Last week, Oakland Mayor Jean Quan joined ArtPlace director Carol Coletta in touring the Oakland neighborhood that was designated one of America's Top 12 ArtPlaces. As she announced the award at the press conference, Carol made the point of saying this award was data-based and in fact entirely statistical. Since it’s not biased or subjective, the selection carries even more weight for many in the Oakland community.
Mayor Quan proudly accepted the award on behalf of the city that has become, in her words, "cooler than San Francisco!" And she emphatically credited a public-private-nonprofit partnership for the incredible turnaround of several depressed neighborhoods ranging from Old Oakland to Uptown. It's clear that the vibrancy brought to the areas by the emergence of arts nonprofits, in conjunction with for-profits, had economic and human impacts.

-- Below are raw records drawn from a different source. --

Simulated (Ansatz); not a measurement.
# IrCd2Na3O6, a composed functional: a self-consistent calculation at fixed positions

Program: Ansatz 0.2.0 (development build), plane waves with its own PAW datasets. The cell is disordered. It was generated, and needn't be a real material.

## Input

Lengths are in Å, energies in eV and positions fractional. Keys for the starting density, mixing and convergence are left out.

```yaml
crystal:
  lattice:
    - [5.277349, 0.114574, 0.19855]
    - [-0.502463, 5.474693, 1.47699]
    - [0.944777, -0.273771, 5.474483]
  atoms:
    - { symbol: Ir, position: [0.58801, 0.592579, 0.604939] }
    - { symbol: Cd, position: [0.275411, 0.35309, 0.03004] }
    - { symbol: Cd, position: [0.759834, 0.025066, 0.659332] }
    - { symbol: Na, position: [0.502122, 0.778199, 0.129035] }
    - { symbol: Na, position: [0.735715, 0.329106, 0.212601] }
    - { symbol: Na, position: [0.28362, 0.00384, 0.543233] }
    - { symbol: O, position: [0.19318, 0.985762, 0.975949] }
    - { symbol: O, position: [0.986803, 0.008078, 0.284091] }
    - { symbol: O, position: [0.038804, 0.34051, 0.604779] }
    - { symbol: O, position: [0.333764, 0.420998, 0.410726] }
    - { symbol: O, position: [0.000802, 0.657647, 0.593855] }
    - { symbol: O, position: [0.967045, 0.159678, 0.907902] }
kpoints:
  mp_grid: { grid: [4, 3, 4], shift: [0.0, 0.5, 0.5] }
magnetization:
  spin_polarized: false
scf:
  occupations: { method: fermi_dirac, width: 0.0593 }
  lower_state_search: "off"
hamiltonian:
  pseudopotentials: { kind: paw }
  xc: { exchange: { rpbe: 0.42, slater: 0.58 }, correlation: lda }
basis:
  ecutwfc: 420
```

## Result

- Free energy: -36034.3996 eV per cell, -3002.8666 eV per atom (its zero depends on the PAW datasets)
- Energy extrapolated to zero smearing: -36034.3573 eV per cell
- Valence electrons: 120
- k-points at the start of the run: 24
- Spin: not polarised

ArtPlace, an initiative of national and regional foundations, federal agencies and major banks to accelerate creative placemaking, identified the top ArtPlaces in the nation’s largest U.S. metropolitan areas. An array of data and other factors were considered in selecting the neighborhoods, which were successful at combining art, artists and venues for creativity and expression with independent businesses, retail shops and restaurants, and a walkable lifestyle to make vibrant neighborhoods. Other California neighborhoods that joined Oakland in the Top 12 were San Francisco's Mission District and Central Hollywood in Los Angeles.